As the John Dramani Mahama led administration has uncapped the common fund, undoing the capping done by the previous government led by Nana Akuffo-Addo, Cletus Dapilah Seidu, Member of Parliament for Jirapa has noted that the various Metropolitan, Municipal and District Assemblies (MMDAs) have regained their glorious days where development would be decentralized and not centralized.
According to him MPs and Ghanaians are applauding president Maham for sending funds directly to the assemblies which was a promise given and has been fulfilled.
“In the 2025 budget, we said eighty (80) percent of the funds would be sent to MMDAs for them to do development that the people need.
Unlike those days where procurement of goods and services, and logistics are done in Accra and dump on them; when in fact, they do not need those things and MMDCEs are so happy to the extent that those who served as MMDCEs under the previous administration are not happy with the policy they were implementing when they were in government, he said in an interview with Ghanamps.com.
Again, when you speak to them they tell you the current MMDCEs would have the free hand to work because the Assemblies would be very active again. “I tell you the last eight years the Assemblies were almost dead; senior officers management and planning officers, directors, engineers – they did not feel like going to work because they had nothing to go and do because nothing was happening”.
But now they have released the first common fund to them, they are active and working, they are undergoing procurement to undertake contracts and all that, so every office is busy working; formerly nothing. They formerly go there to read papers, close and go home and there were days they did not go at all because there is nothing to do at the assemblies, he added.

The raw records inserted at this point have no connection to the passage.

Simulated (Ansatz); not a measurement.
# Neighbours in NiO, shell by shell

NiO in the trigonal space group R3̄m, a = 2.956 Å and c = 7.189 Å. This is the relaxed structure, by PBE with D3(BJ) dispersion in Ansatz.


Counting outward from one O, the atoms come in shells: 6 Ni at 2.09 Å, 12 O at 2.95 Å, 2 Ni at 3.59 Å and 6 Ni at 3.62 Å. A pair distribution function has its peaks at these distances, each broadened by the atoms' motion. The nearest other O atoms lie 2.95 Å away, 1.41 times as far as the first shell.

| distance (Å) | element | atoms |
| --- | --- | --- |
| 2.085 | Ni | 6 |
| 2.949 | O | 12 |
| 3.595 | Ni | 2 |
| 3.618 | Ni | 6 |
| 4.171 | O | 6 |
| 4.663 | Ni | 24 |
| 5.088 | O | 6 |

He affirmed that the manner in which the previous administration denied the Assemblies of funds was one of their cardinal mistakes under the former Finance Minister Ken Ofori Atta, something they should not have done because development cannot be centralised to achieve the needed impact.
The decentralization concept was to send development to the people and if you centralise it, how were the Assemblies going to develop? They were paying lips service to development for the people and it reflected in the polls.
He contended that in some of the assemblies, it was difficult to see any fully complete CHPS compound, three-unit classroom block because sent to them were used for administrative purposes.